Oil began the year with a surge, rising 1% on Tuesday after a naval clash in the Red Sea focused investor attention on possible Middle East supply disruptions and expectations that the Chinese government would step in with economic stimulus, increasing the demand outlook in the top crude importer in the world.

Brent crude was up $1.03, for a 1.3% gain, bringing it to $78.07 per barrel as of 02:25 GMT, as West Texas Intermediate crude was at $72.53 per barrel, for an increase of 1.2%, or 88 cents.

Investors grew concerned the Israeli military action in Gaza could morph into a wider regional conflict following a naval clash in which US helicopters repelled an attack Sunday that was launched by Houthi rebels, backed by Iran. The Houthis had launched in boats, seeking to board a Maersk container vessel in the Red Sea, killing ten militants and sinking three Houthi ships, according to a series of accounts by Maersk, American and Houthi officials.

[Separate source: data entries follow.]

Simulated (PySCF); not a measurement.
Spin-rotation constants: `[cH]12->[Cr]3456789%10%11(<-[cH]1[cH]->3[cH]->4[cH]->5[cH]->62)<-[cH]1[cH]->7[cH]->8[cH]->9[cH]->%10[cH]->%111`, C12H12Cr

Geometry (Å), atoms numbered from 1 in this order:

Iran, in addition to backing the Hamas militants in Gaza which launched the October 7th surprise attack on Israel, backs other militant groups throughout the Middle East, including the Houthi rebels of Yemen. Were the US to allow the conflict to widen, even including Iran, it could close crucial waterways vital to the shipment of oil, including the Strait of Hormuz and the Red Sea.

Referring to the Chinese New Year holiday in early February, Leon Li, a Shanghai-based CMC Markets analyst said, “The oil price may be affected by the escalation of the situation in the Red Sea over the weekend and the peak demand season during China’s Spring Festival.”

He added that there is now an expectation of a price rebound in January, after the forecast holiday demand came in high.

Then on Monday, after the naval clash, it was reported by Iranian media that an Iranian warship had sailed into the Red Sea, further heightening tensions.

Many shippers have already routed their cargoes away from the conflict zone in the Red Sea, taking longer, more expensive routes. Ship tracking data shows that there are already at least four tankers carrying jet fuel and diesel bound for Europe from the Middle East and India which have rerouted around Africa to avoid the Red Sea.

Meanwhile, in China investors are expecting to see fresh stimulus measures out of the government following government data which showed a third month in a row of contractions in manufacturing activity.

However there is also a private sector report which claimed there was an expansion in the sector last month, though it also showed that there was a decline in the confidence of factory owners for 2024 compared to the November figure.

Both Brent and WTI fell more than 10% in 2023, ending the year at their lowest points since 2020, off the likelihood of slowing economic growth and increasing concerns of growing supply, particularly from producers outside of the Organization of the Petroleum Exporting Countries (OPEC).

According to a Reuters poll on Friday, analysts, predicting weak global growth would constrain demand, while geopolitical tensions offered price support, forecast Brent crude averaging $82.50 per barrel for 2024. In 2023, Brent averaged $82.17.